RepNeXt: A Fast Multi-Scale CNN using Structural Reparameterization

The top-1 accuracy is tested on ImageNet-1K and the latency is measured by an iPhone 12 with iOS 16 across 20 experimental sets.

RepNeXt: A Fast Multi-Scale CNN using Structural Reparameterization.
Mingshu Zhao, Yi Luo, and Yong Ouyang [arXiv]

Abstract

We introduce RepNeXt, a novel model series integrates multi-scale feature representations and incorporates both serial and parallel structural reparameterization (SRP) to enhance network depth and width without compromising inference speed. Extensive experiments demonstrate RepNeXt's superiority over current leading lightweight CNNs and ViTs, providing advantageous latency across various vision benchmarks. RepNeXt-M4 matches RepViT-M1.5's 82.3% accuracy on ImageNet within 1.5ms on an iPhone 12, outperforms its AP$^{box}$ by 1.3 on MS-COCO, and reduces parameters by 0.7M.

Conclusion

In this paper, we introduced a multi-scale depthwise convolution integrated with both serial and parallel SRP mechanisms, enhancing feature diversity and expanding the network’s expressive capacity without compromising inference speed. Specifically, we designed a reparameterized medium-kernel convolution to imitate the human foveal vision system. Additionally, we proposed our light-weight, general-purpose RepNeXts that employed the distribute-transform-aggregate design philosophy across inner-stage blocks as well as downsampling layers, achieving comparable or superior accuracy-efficiency trade-off across various vision benchmarks, especially on downstream tasks. Moreover, our flexible multi-branch design functions as a grouped-depthwise convolution with additional inductive bias and efficiency trade-offs. It can also be reparameterized into a single-branch large-kernel depthwise convolution, enabling potential optimization towards different accelerators.

For example, the large-kernel depthwise convolution can be accelerated by the implicit GEMM algorithm: DepthWiseConv2dImplicitGEMM of RepLKNet.

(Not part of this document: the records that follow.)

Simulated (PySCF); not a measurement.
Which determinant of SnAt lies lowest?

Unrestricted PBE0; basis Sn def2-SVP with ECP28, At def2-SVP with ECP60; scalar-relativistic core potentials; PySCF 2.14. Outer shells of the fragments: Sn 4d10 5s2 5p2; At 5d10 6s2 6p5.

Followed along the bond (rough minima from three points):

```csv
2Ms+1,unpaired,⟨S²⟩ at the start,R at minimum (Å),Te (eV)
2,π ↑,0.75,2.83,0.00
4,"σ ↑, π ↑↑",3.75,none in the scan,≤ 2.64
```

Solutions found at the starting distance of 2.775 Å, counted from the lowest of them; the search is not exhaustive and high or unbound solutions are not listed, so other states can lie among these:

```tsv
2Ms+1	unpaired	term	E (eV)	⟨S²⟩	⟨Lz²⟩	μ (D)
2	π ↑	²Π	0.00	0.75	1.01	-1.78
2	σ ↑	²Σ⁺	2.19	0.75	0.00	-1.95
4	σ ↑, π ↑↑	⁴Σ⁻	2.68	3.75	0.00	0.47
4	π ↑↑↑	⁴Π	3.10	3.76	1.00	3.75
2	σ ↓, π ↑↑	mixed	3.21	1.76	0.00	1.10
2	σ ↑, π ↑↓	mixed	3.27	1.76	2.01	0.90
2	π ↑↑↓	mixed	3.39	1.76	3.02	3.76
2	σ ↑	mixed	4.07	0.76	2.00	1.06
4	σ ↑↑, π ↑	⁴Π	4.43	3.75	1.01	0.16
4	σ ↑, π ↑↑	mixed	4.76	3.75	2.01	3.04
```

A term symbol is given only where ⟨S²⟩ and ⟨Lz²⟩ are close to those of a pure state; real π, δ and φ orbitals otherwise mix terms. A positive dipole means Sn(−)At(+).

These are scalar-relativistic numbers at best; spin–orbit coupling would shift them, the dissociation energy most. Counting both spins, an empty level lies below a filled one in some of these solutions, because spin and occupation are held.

Many token mixers can be generalized as a distribute-transform-aggregate process:

Token Mixer	Distribution	Transforms	Aggregation
ChunkConv	Split	Conv, Identity	Cat
CopyConv	Clone	Conv	Cat
MixConv	Split	Conv	Cat
MHSA	Split	Attn	Cat
RepBlock	Clone	Conv	Add

ChunkConv and CopyConv can be viewed as grouped depthwise convolutions.

Chunk Conv

class ChunkConv(nn.Module):
    def __init__(self, in_channels, bias=True):
        super().__init__()
        self.bias = bias
        in_channels = in_channels // 4
        kwargs = {"in_channels": in_channels, "out_channels": in_channels, "groups": in_channels, "bias": bias}
        self.conv_i = nn.Identity()
        self.conv_s = nn.Conv2d(kernel_size=3, padding=1, **kwargs)
        self.conv_m = nn.Conv2d(kernel_size=7, padding=3, **kwargs)
        self.conv_l = nn.Conv2d(kernel_size=11, padding=5, **kwargs)

    def forward(self, x):
        i, s, m, l = torch.chunk(x, chunks=4, dim=1)
        return torch.cat((self.conv_i(i), self.conv_s(s), self.conv_m(m), self.conv_l(l)), dim=1)

    @torch.no_grad()
    def fuse(self):
        conv_s_w, conv_s_b = self.conv_s.weight, self.conv_s.bias
        conv_m_w, conv_m_b = self.conv_m.weight, self.conv_m.bias
        conv_l_w, conv_l_b = self.conv_l.weight, self.conv_l.bias

        conv_i_w = torch.nn.functional.pad(torch.ones(conv_l_w.shape[0], conv_l_w.shape[1], 1, 1), [5, 5, 5, 5])
        conv_s_w = nn.functional.pad(conv_s_w, [4, 4, 4, 4])
        conv_m_w = nn.functional.pad(conv_m_w, [2, 2, 2, 2])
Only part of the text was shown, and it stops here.